Joko Beck writes: “Life always gives us exactly the teacher we need at every moment… Every moment is the guru.” This wisdom challenges us to reframe every frustration, loss, or difficulty not as meaningless obstacles but as opportunities for transformation. In advocacy, this shift is profound. Trials are filled with red lights, delays, hostile witnesses, difficult judges, and heartbreaking losses. If we approach each as an unwanted accident, despair follows. But if each is teacher, every setback becomes part of the curriculum of growth.
In psychodrama, Moreno called this surplus reality—the recognition that even the most painful roles can become spaces for learning when enacted consciously. The witness who trembles, the juror who resists, the lawyer who falters—each carries a teaching moment. The key is not to fight reality, but to meet it as role and revelation.
Neuroscience shows that our brains are plastic, constantly reshaped by experience. Each moment of stress or difficulty is not only a threat but a potential rewiring of resilience. By reframing adversity as teacher, we train the nervous system to transform reactivity into presence.
Sociometry expands the frame: every difficult person or obstacle is not only our personal teacher, but a node in the social matrix teaching the group. An obnoxious supervisor or hostile cross-examiner is not only “against me”—they are shaping the collective roles of everyone who encounters them. The group grows by how it meets challenge.
BTC applies this wisdom to trial practice. In the courtroom, every interruption, every objection, every hostile glance can be reframed as the guru. Instead of resisting, the advocate learns to engage: “What is this teaching me? What role is being revealed here?” In this way, trial is no longer just contest, but classroom.
Didactic Section
1. Every Obstacle as Teacher
The mosquito, the red light, the traffic jam—these represent daily irritations. In court, they are delays, rulings, or procedural setbacks. By seeing them as teachers, we stop fighting reality and start learning from it.
2. Difficult People as Gurus
The obnoxious supervisor or hostile opposing counsel is not just opponent, but teacher. They reveal our triggers, force us to practice boundaries, and invite us to live into new roles of patience and authority.
3. Illness and Loss as Deep Curriculum
Suffering and grief are teachers of humility, compassion, and endurance. In the courtroom, cases built on loss remind us that pain itself is a professor—teaching us to honor lives, not just argue facts.
4. Joy, Depression, and Addiction as Instructors
Every internal state teaches. Joy expands our capacity for presence; depression teaches surrender and depth; addiction teaches longing for wholeness. For lawyers, these lessons shape empathy for clients whose lives hold these very struggles.

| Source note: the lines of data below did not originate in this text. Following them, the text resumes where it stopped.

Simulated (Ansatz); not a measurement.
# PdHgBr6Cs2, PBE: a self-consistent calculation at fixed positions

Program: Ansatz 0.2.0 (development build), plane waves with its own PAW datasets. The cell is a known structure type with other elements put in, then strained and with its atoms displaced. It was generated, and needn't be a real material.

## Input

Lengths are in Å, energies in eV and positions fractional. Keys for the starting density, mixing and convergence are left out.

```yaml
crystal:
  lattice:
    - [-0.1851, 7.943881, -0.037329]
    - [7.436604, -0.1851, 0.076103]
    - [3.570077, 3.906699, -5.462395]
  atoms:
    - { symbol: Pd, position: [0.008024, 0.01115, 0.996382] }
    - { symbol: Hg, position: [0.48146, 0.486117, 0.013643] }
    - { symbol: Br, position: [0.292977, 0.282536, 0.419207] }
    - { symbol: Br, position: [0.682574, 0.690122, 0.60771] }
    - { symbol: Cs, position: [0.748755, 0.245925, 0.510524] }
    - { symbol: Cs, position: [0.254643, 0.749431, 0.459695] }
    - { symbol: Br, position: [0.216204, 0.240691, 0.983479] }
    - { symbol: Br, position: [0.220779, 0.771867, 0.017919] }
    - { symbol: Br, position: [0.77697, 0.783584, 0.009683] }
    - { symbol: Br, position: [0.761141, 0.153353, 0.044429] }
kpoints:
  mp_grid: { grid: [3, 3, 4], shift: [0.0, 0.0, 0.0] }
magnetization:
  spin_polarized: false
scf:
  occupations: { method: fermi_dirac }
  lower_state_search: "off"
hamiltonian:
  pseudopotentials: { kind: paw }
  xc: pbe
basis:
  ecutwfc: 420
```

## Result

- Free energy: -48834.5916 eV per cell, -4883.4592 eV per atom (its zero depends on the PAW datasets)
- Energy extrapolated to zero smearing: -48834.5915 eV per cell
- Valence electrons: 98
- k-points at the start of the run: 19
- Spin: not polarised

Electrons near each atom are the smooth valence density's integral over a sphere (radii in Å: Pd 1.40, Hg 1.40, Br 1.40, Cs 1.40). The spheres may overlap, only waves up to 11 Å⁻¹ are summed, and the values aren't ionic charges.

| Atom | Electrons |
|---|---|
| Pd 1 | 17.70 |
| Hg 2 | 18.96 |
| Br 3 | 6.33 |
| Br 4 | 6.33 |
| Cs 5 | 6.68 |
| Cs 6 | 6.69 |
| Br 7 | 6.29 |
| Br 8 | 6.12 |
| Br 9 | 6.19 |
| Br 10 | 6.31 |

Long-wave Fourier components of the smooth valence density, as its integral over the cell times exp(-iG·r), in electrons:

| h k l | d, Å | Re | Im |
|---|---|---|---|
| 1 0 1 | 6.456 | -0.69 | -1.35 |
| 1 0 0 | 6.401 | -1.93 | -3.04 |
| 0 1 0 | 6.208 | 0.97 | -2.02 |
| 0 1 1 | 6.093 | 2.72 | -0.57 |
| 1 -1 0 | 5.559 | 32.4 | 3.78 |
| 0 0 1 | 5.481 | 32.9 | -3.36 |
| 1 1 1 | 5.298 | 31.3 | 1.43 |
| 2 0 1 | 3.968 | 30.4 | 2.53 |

5. Every Breath as the Guru
The most fundamental teacher is breath. In trial, returning to breath grounds the advocate, restores the nervous system, and opens access to spontaneity. Breath is the guru reminding us that presence, not perfection, is the way forward.
The 5 W’s of Learning from Adversity
Who
The “who” of this teaching is not only the individual lawyer or witness but the entire courtroom community. Each participant—judge, jury, advocate, client, clerk—is both student and teacher at once. A juror frustrated by the length of testimony becomes the guru of patience. A client overwhelmed by cross-examination becomes the guru of resilience. Even the judge’s stern rebuke can become the guru of humility and focus for the lawyer. The “who” is universal: no one is exempt from this dynamic. In fact, the most unlikely figures often emerge as the most profound teachers, precisely because they reveal roles and reactions we try hardest to avoid.
What
What is revealed by Joko Beck’s teaching is a radical reframing of adversity: every obstacle is not an accident to be dismissed or fought against, but a deliberate opportunity to grow. The mosquito is not just irritation; it is the lesson of tolerance. The hostile witness is not just opposition; they are the lesson of containment and groundedness. In BTC practice, what emerges is the recognition that the story is not only about events, but about how roles evolve when pressure mounts. Each obstacle becomes a mirror, showing us what role we currently inhabit and what role we are invited to grow into. The “what” is the invitation to see meaning where we once only saw misfortune.
When
Teaching moments occur most powerfully at rupture points—moments when the flow of a trial, a conversation, or a life is disrupted. A red light halts us. A hostile objection derails our rhythm. A sudden loss shakes the ground beneath us. These ruptures feel like setbacks, but in fact they are the very conditions that make new learning possible. Neuroscience shows that brains rewire under stress; sociometry shows that groups reorganize under pressure. The “when” is not in moments of ease but in moments of tension, when old patterns no longer suffice and new roles must be lived into. The trial, with its constant interruptions, objections, and rulings, becomes a laboratory of teachers.
Where
The guru appears everywhere—on the drive to court, in the witness chair, in the jury box, in chambers, even in the lawyer’s own body as anxiety rises before speaking. There is no “neutral space” where learning is absent. The courtroom itself is a crucible of teaching, each corner holding a lesson. The hallway outside may teach patience; the bench may teach humility; the jury’s silence may teach presence. And yet the “where” extends beyond court: every environment, from the traffic jam to the quiet of chambers, is charged with the possibility of teaching. Wherever resistance arises, the guru waits.
Why
The why is liberation. If life’s obstacles are only misfortunes, advocacy becomes an exhausting war against circumstance. Lawyers burn out, clients collapse, jurors disengage. But if every moment is the guru, then nothing is wasted—each obstacle becomes fuel for growth. This reframing changes the meaning of trial: it is not simply contest but curriculum, not only a fight but a path of transformation. The “why” is that without this perspective, trial practice corrodes the soul. With it, trial becomes a teacher of resilience, compassion, and presence. In the end, the why is survival—not merely surviving the courtroom, but surviving as a whole and human advocate.
Demo-Action
Exercise: The Guru in the Obstacle
Ask participants to recall a recent trial setback or frustration.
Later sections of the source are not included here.